Now might be the time to admit it: You have a data problem. You’re surrounded by it. It’s flooded your desk, overwhelmed your hard drive and is piling up like floor-to-ceiling garbage in your consciousness. And you’re afraid to throw any of it away. “What if I need it one day? I invested in it, so it has to be worth keeping, right?” You’ve ended up in this cluttered mess, surrounded by information when all you really wanted is to be surrounded by answers.
You’re a data hoarder. But you are not alone and help is out there.
For the last couple of years, Big Data has been the fixation of every marketer struggling to understand its audience better, and for understandable reasons. We know the world of content is fractured. People consume wide, varied streams, from traditional TV to search engines, social networks and mobile apps.
And as their consumption footprints expand, marketers have responded by diversifying how they reach people and the way they measure those interactions. Marketers today spend so much time collecting every single real-time data metric (shopper data, digital data, social data, mobile data, etc.), but they easily lose sight of the true purpose for collecting all this information in the first place: to find insights that will help them be smarter and more efficient. The Big Data idea has been: “With this much info at our fingertips, marketers can’t lose.” But the reality is that Big Data is often a damn mess.
The truth is that more stuff does not make your house and life better, and more data does not make you smarter or provide more meaningful insights. Most marketers waste a lot energy collecting data that is not usable and would greatly benefit from a new Small Data strategy. It’s about efficient effort for maximum effect. Unless you have an army of Google statisticians at your disposal, why collect metrics that provide no real insight?

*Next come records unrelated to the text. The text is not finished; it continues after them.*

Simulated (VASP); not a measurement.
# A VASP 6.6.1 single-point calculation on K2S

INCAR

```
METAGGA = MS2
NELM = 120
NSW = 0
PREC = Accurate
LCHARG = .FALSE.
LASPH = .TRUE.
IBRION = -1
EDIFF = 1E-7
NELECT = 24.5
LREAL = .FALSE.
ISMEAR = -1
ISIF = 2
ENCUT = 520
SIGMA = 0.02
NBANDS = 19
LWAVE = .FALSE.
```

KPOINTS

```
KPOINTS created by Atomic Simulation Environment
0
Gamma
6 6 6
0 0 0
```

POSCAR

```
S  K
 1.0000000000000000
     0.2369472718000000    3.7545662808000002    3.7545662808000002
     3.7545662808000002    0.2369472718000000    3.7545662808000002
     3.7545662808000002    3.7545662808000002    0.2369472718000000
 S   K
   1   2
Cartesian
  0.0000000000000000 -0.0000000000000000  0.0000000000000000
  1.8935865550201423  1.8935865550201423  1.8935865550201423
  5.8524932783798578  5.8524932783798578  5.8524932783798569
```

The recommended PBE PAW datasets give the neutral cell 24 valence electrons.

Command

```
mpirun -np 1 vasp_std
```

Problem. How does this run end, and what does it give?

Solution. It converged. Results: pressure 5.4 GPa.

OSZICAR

As a hoarder, you have the same problem every hoarder has—whether you are hoarding trash you collected from a dumpster or stockpiling metrics. You don’t know how to say, “Enough already.” What is the first thing professional organizers do in dealing with hoarders? They take assessment of the situation, create a plan of attack and begin throwing stuff out. You need to do the same.
Start backwards. Decide where you want to go before you even begin. A learning agenda is a great way to start—meaning, align your objectives with learning questions. Accept that there are always priorities when it comes to objectives, and if that list of “what’s important” includes everything and the kitchen sink, you are setting yourself up for failure.
Next, get your KPIs (key performance indicators) organized. Every objective you have can be measured through a wee list of KPIs. (Smoke, for example, is a pretty dependable KPI for fire.) If you feel the list is too small, that’s actually a sign you’re doing it right.
You may have a few metrics working together to create a KPI (engagement scores typically combine Facebook likes, Twitter impressions and social media engagement metrics divided by the number of unique visitors), and that’s OK as long as it is laddering up to one of your few objectives. You will be tempted to hoard data simply for the sake of collecting data, but if a metric exists that does not have a home, it is probably not worth measuring. Or worse, you may have forgotten an important objective which includes this metric. Keep the KPIs aligned with specific objectives, neatly and cleanly.
Big Data might be OK if you have resources, expertise and time lines to properly mine multiple sources of data, process those data points, and integrate and refine them into insights. But try to give yourself a little intervention here to look for hoarding tendencies.
Look at yourself in the mirror and ask if you really have this luxury of maintaining a Big Data approach under compressed deadlines. A Small Data strategy is powerful in its simplicity and effectiveness.
Small works. Time to clean up your act.